How Libraries Work: a Request

Two months away, and my first post back is going to be a request, since I’m too swamped to write up my hostile thoughts on the Authors’ Guild irritating lawsuit against Michigan et al. For the curious, I did manage to finish my book on libraries and the Enlightenment, and I’m working on editorial revision suggestions at the moment. So no blogging, but I’ve done a bunch of writing in the last two months and I’ll be plugging it like crazy once it’s published.

To the request. Last spring, our library conducted a wide-ranging survey of faculty and students that got a lot of feedback. As I was reading through the hundreds of written comments, I kept thinking that the frustrations some scholars have might be lessened if they knew more about scholarly publishing in general and how research libraries work. I don’t mean how scholars use them, but what goes on in the background, all the messy stuff we often try to hide from library users behind a seamless facade.

It might still annoy someone that X journal isn’t available online for the last year or Y ebook is the only version we have when they really want the print or that what they want is in offsite storage and they have to wait a day to get it, but at least they’d understand why. As a departmental liaison, I especially want people to understand that it’s not my fault, or the library’s fault, and that the best intentioned librarians still have to work within a system they don’t control. I also want to present this as information, not advocacy, so I won’t be talking up open access or pillorying publishers.

As a consequence, I’m putting together a presentation for grad students and faculty about how libraries work, especially large research libraries, and the initial group I pitched it to seemed interested. Here’s a list of topics I’ve thought about so far, loosely divided into content and process/policy:

  • Scholarly information universe: it’s complicated
  • Copyright
  • Approval plans/ firm orders
  • Ebooks
  • Ejournals/ Big Package
  • Archives/ Gray literature/ Unusual stuff
  • Library Cooperation: PTS/BD/ILL/ARL/CRL (PTS and BD are local concerns)
  • Digital Preservation: Hathi Trust/ LOCKSS/ Portico

  • How we get stuff
  • What stuff we get
  • Why we get, or don’t get, stuff
  • Why that stuff is, or is not, online
  • Why some stuff is harder to get than other stuff
  • Why the stuff is, or is not, in the main library building
  • Why the stuff is organized like it is

I’m hoping to fit that all together into a somewhat coherent 30-45 minutes. I have two requests, since I know a lot of my readers probably have similar issues.

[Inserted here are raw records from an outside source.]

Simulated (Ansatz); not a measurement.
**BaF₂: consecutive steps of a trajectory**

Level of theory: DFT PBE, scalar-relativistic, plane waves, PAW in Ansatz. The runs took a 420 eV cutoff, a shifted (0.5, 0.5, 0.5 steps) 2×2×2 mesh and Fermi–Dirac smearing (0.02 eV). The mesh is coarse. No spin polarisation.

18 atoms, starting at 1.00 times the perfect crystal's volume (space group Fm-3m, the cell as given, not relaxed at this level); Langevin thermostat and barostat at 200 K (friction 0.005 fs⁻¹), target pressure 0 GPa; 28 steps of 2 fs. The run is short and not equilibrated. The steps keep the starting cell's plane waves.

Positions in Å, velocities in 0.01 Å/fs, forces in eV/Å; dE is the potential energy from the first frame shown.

1) have any of you done similar presentations for faculty or students, and if so could you share what you covered with me?

And 2) do any of you have other suggestions for general information about how libraries work that I’m missing, but that might be useful for scholars to know?

You can leave a comment, or just email me at I would appreciate any advice people have to offer.

Thanks in advance.

4 thoughts on “How Libraries Work: a Request

  1. Perhaps this is too basic for your scholars, or too offtopic to be part of your presentation, but it seems like there could be a valid side process (or intertwined process):
    - how you get stuff from us
    - what stuff you (and your students!) can get from us
    - why you can get some stuff from us but not other stuff

    and so on.
    As a circulation coordinator at a small school, I find that new professors (who are very often fresh PhDs from large research universities) have sometimes been so deeply immersed in their extremely specific corner of the world for the past several years that they really aren’t sure how to help their undergraduates use the library in an undergraduate fashion, how reserves work, how to go about making a purchase request for materials, etc… not just in our specific context, but in any context.

  2. Thanks, Marianne. I think these are definitely related, and one thing I definitely want to get across is the WHY they can, or can’t, get stuff, because I think that frustrates a lot of people, and understandably so.

  3. You may be including this in the “how we get stuff” part, but giving the actual prices of stuff–particularly databases and journals–is something that always catches people’s attention.

  4. A very good suggestion, and something I’d considered. I’ll be doing this for humanities scholars, so the prices won’t be quite as shocking as if I were talking to scientists, but I suspect they might be surprised how much things cost.